I'm sitting in the West Bank. That awful place the media screams about when the word Israel is mentioned.

It's a lazy holiday afternoon. I've tried reading academic articles about washback - the academic term applied for the affects testing has on the education system. I've failed reading two pages due to the laziness that sits on top of this arid air. I've made Hebrew flashcards to try and get my Hebrew up to par. I've not been able to get myself motivated there either.

Last night, after dinner, a group of children came and performed a Biblical story inside of my girlfriend's family's Sukkah. We constructed it yesterday afternoon. We had dinner outside. Her family was nice enough to prepare some dishes for me without meat. Prayers were recited. Wine passed around. Bread torn and dipped into salt. Even then, the anticipation and sitting around was heavy and dry. Today it has grown more comfortable, and yet, I still find myself feeling oppressed by the lazy heat that hangs in everything.

I hear the call to prayer from the mosques in the nieghboring Arab villages from time to time. The full moon was bright and radiant last night. We're wedged in between the oppressive heat of summer and the wet, windy winter that awaits us. I, too, feel wedged between critical observer and active participant in the events unfolding around me. To grow up feeling so disconnected from the word Jew, and now to be totally acepted and embraced because of this word. The contrast is unsettling for me....even after more than a year of being here.

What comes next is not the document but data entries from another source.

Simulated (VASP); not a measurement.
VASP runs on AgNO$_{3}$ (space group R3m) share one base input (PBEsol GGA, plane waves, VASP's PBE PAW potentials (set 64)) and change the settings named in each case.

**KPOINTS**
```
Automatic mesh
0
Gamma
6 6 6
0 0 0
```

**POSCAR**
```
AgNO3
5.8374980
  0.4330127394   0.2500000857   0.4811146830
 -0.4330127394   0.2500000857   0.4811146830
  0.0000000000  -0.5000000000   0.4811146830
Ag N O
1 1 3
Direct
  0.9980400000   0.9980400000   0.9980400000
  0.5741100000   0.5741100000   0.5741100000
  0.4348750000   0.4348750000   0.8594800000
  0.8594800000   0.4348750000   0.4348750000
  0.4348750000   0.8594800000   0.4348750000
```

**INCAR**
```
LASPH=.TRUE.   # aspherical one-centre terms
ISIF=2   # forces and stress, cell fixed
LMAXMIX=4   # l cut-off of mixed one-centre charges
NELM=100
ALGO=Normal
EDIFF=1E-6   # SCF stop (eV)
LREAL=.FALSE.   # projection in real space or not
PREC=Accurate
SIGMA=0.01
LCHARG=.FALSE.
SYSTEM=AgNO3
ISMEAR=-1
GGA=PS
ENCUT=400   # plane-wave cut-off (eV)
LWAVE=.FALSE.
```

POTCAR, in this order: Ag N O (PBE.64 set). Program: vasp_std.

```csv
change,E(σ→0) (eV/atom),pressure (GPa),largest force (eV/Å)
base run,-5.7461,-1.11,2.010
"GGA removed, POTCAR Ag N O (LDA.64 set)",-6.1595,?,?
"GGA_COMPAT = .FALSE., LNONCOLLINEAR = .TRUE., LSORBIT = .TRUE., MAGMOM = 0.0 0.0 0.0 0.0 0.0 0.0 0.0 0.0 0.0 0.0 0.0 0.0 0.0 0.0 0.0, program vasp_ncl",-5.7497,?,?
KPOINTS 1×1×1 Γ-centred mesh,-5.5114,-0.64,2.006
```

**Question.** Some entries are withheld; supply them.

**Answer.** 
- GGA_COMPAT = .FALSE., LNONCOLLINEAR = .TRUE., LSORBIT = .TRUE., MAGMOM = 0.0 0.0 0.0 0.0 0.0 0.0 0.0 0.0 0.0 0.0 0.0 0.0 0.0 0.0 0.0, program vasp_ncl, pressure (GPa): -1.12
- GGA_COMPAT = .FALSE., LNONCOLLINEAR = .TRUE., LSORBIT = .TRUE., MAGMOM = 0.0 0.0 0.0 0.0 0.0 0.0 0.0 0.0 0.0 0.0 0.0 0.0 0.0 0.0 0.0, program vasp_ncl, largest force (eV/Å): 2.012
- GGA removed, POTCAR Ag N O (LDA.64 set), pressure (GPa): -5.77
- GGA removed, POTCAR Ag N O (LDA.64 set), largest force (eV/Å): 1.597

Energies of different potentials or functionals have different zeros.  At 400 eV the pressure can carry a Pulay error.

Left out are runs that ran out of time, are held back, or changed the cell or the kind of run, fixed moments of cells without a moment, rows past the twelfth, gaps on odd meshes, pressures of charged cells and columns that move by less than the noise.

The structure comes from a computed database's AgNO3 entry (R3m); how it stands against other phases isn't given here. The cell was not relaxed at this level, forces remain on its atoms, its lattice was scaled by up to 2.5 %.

Things with my girlfriend are amazing. The only thing we can't discuss is politics. And really....why would we want to? Our love is joyous and grows with every day. Why let the games of man interfere with our feelings for one another? However, it's moments like these, as I lay around in the desert air, I do realize there is a certain level of reality that surrounds our fantasy love. It doesn't bother tossing it around, but I do see how it could. I enjoy it here, and also see the delicate, fragile case it is surrounded in.

These are the thoughts of this lazy, arid ramble between lunch and dinner on the Sukkot holiday. Hag Samayach (Happy Holidays) everyone.